Aid Needs Help
Ray Offenheiser worked at the Ford Foundation Dhaka and Lima offices in 1986-1996. From Foreign Policy, May 4, 2010 The U.S. foreign assistance system desperately needs reform, but first we need a better sense of what it's for.BY RAYMOND C. OFFENHEISER | APRIL 30, 2010
If you were to try to draw out a diagram of the U.S. government's toolkit for fighting global poverty, you would quickly find yourself submerged in a spaghetti bowl of confused and conflicting responsibilities, mandates and authorities, with no clear goals, and no shared vision. This confusion on paper leads to confusion on the ground, with very real costs for U.S. foreign policy and the world's poor.
For example, in El Salvador, the responsibility for U.S. aid is shared between 11 different government agencies, each with different agendas and sometimes conflicting priorities. In Kenya, the United States procures its own HIV/AIDS test kits and AIDS drugs at four times the cost other donors pay. In Bangladesh, the United States collects several times the amount in tariffs than it provides in development assistance, essentially taxing the very trade U.S. leaders tout as the solution to poverty. In Cambodia, government officials typically find it easier to get information on aid resources from the Chinese government than from the U.S. government. And in Afghanistan -- where a "civilian surge" of humanitarian aid efforts has been promised -- two separate USAID contractors recently discovered by chance they were doing virtually the same project, in the same town.

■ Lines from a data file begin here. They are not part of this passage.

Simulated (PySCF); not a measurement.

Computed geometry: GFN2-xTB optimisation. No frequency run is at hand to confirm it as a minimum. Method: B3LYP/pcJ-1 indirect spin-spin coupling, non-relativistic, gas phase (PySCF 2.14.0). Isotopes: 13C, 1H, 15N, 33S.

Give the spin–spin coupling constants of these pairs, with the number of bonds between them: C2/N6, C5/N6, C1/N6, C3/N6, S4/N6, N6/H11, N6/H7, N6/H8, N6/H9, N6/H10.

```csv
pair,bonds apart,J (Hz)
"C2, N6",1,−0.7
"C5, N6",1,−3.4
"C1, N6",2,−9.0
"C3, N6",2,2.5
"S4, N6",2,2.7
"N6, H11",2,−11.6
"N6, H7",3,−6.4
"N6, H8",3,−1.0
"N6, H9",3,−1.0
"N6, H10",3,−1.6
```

Seeking to address problems like these, U.S. President Barack Obama is expected in the coming weeks to consider a report from his National Security Council staff containing proposals for reorganizing U.S. foreign aid to make it more effective and accountable.
The fact that one-third of the planet -- 2 billion people -- remains trapped in poverty poses a singular challenge to the interests and values of the United States. Obama agrees, and has framed development as one of the three pillars of U.S. national security, along with defense and diplomacy. But his. government is still trying to address this 21st-century challenge with a 20th-century toolkit.
Previous attempts to reform the aid system have only complicated the situation. The Foreign Assistance Act of 1961 integrates 140 different goals and priorities and 400 directives, and is executed by at least 12 departments, 25 different agencies, and almost 60 government offices. Moreover, successive presidents and congresses have often chosen to work around the act, enacting more than 20 additional pieces of legislation to achieve their foreign-aid goals. As a result, the existing system's mission has become muddled and confused, cluttered with earmarks, special coordinators, and loopholes.
The Obama administration set out to tackle this challenge by mandating a presidential review of global development policy. Secretary of State Hillary Clinton -- a development leader in her own right -- has launched the Quadrennial Diplomacy and Development Review (QDDR), a State Department and USAID process aimed at revamping the department's operating procedures. But without a clear strategy, the QDDR promises to be an operational plan written in the absence of a guiding mission.
By merely tinkering with the existing system without a clear a vision for what U.S. development efforts should achieve, the Obama administration could end up making things worse, not better. Each new plan, legislative proposal, initiative, or objective further confuses the existing system. Together, they represent a failure of leadership and strategy that hobbles U.S. efforts to fight global poverty.
The administration needs to step back and deliver a clear articulation of mission and strategy to guide reform -- a National Strategy for Global Development. For those of us in the development community, such a strategy should answer a few basic questions. What are the intended outcomes of U.S. global development policy? How do we know we are investing in the right things? How do we know if development assistance efforts are successful? And how can we best help poor countries -- and poor people -- lead their own development?
Obama's strategic goal should be to support those citizens and governments who are working together to achieve private-sector driven economic growth that is broad-based, equitable, and sustainable. The strategy's scope should not be limited to foreign aid, but should reflect the impact of other global policies, such as trade and migration, on development outcomes. The strategy should link global development and humanitarian response both to American values and to U.S. national interests. Importantly, it should clarify that it is always in the U.S. interest to adhere to the principles of effective development and humanitarian response and to seek sustainable development outcomes even in those settings where the United States needs to employ development aid for diplomatic or defense purposes.
Currently, much time and effort is being invested in trying to figure out how to make sense of the organizational chart and how to get all the agencies to talk to one another. But no one is articulating any sort of logic for what they should all be doing in the first place. Issuing an "org chart" without first articulating a clear vision amounts to nothing more than stirring the spaghetti bowl. That would be a loss for both the Obama administration and millions of people living in poverty.
Imagine, instead, each agency, program, and development partner contributing its particular strengths toward one clear, shared goal of reducing global poverty. That would be a legacy. But time is running out. The government went a year without a USAID administrator, and two years could easily slip by before there's a strategy. Now is the time for the Obama administration to step back from simply stirring the spaghetti and finally articulate a strategic vision for how the United States will fight global poverty.